LEADERSHIP
Shaping Communities Through Culture, Systems, and Place
Executive Director
Shavon Annette is a cultural architect and nonprofit executive leading initiatives at the intersection of place, people, and systems.
Under her leadership, the Bartlesville Cultural Center is evolving into a city-wide cultural hub focused on cultural preservation, community activation, place-based revitalization, and long-term development.
Her work today focuses on applying these skills to building cultural infrastructure, strengthening community activation, and advancing civic engagement initiatives.
Strategic Focus Areas
These focus areas guide the programming, partnerships, and long-term development of the Bartlesville Cultural Center.
Cultural Infrastructure
Community Revitalization
Civic and Cultural Engagement
Narrative and Memory Preservation
Systems that preserve history, strengthen identity, and connect communities across generations.
Place-based strategies that align vision, partnerships, and investment to move communities forward.
Creating pathways for residents to engage in culture, leadership, and community stewardship.
Programs and initiatives that ensure community stories are documented, preserved, and carried forward.
Background and Experience
Shavon Annette brings a cross-sector background in business, strategy, and organizational leadership to her role as Executive Director.

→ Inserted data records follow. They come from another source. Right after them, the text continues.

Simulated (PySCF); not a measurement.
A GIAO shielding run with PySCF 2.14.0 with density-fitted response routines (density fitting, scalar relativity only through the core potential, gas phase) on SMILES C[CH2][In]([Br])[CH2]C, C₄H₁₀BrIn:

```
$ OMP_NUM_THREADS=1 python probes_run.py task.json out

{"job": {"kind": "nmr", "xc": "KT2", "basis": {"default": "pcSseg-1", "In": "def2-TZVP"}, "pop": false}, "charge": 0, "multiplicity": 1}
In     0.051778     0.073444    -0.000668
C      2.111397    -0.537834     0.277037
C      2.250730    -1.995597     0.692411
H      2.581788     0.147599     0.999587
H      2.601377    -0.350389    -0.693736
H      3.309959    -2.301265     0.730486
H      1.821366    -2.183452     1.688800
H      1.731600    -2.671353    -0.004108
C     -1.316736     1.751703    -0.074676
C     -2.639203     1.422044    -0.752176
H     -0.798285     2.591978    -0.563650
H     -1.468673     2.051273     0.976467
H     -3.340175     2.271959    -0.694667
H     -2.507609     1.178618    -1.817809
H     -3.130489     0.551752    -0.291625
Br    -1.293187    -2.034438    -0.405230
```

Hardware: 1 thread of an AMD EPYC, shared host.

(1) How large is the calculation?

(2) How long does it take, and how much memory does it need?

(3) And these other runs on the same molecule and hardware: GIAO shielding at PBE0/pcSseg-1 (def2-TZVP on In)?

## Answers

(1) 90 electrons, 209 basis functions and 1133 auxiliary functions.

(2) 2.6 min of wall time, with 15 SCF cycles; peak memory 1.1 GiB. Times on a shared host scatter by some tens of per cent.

As a citizen of the Cherokee Nation with heritage rooted in African American, Malagasy, and Muscogee Creek lineage, her commitment to cultural preservation is both professional and personal. Her perspective is shaped by a deep belief that identity, history, and place are essential to how communities thrive across generations.
Her experience includes work in business development, organizational strategy, and operational leadership across both corporate and nonprofit environments. She has managed multi-year budgets, supported organizational restructuring, and contributed to large-scale branding and positioning efforts, including work connected to AT&T Business and AARP. This experience informs her ability to align vision, structure, and execution in ways that support long-term organizational growth.
Her work today focuses on applying these skills to the development of cultural infrastructure, community activation, and civic engagement initiatives.
A Global Perspective on Culture and Place
That work was further shaped while living overseas on the Samaná Peninsula, where she experienced firsthand what it looks like for a community to preserve its identity across generations.
Within the broader Dominican culture, she encountered a distinct community within a community, descendants of free Black Americans who emigrated from Philadelphia in 1824. For over 200 years, they have maintained their culture, Protestant faith, and a unique English Spanish Creole language. This experience deepened her understanding of cultural continuity, belonging, and the role place plays in preserving identity.
In parallel, her day-to-day life placed her in an international environment, engaging with individuals from France, Dominica, Haiti, Germany, Russia, Poland, Brazil, and several African nations. These relationships created space for conversations around culture, international real estate, import and export, and economic systems across different regions.
Equally important was the rhythm of daily life. Shared meals, gatherings, and conversations brought together people from different backgrounds in a way that made cultural exchange natural and consistent. That rhythm of shared meals and informal gatherings became more than a moment, it became a model. What began as a simple evening of cooking together, led by an aspiring chef from the Dominican Republic with others contributing side dishes and desserts, reflected the kind of organic cultural exchange that would later shape what is now known as Taste of Community.
This experience directly informs her leadership at the Bartlesville Cultural Center, where cultural preservation is not treated as a standalone effort, but integrated into community activation, civic engagement, and long term development.
Moments from everyday community life and international cultural exchange.
The inspiration for Taste of Community, a shared meal and community gathering.
Exposure to global investors and development leaders broadened her perspective
on opportunity, investment, and the role vision plays in shaping communities.
Approach
Her work is grounded in the belief that culture is not separate from development. It is foundational to it.
Communities do not grow sustainably without understanding their history, aligning their systems, and creating space for people to see themselves within that future.
Her focus is on moving ideas into coordinated action through structure, partnerships, and long term vision.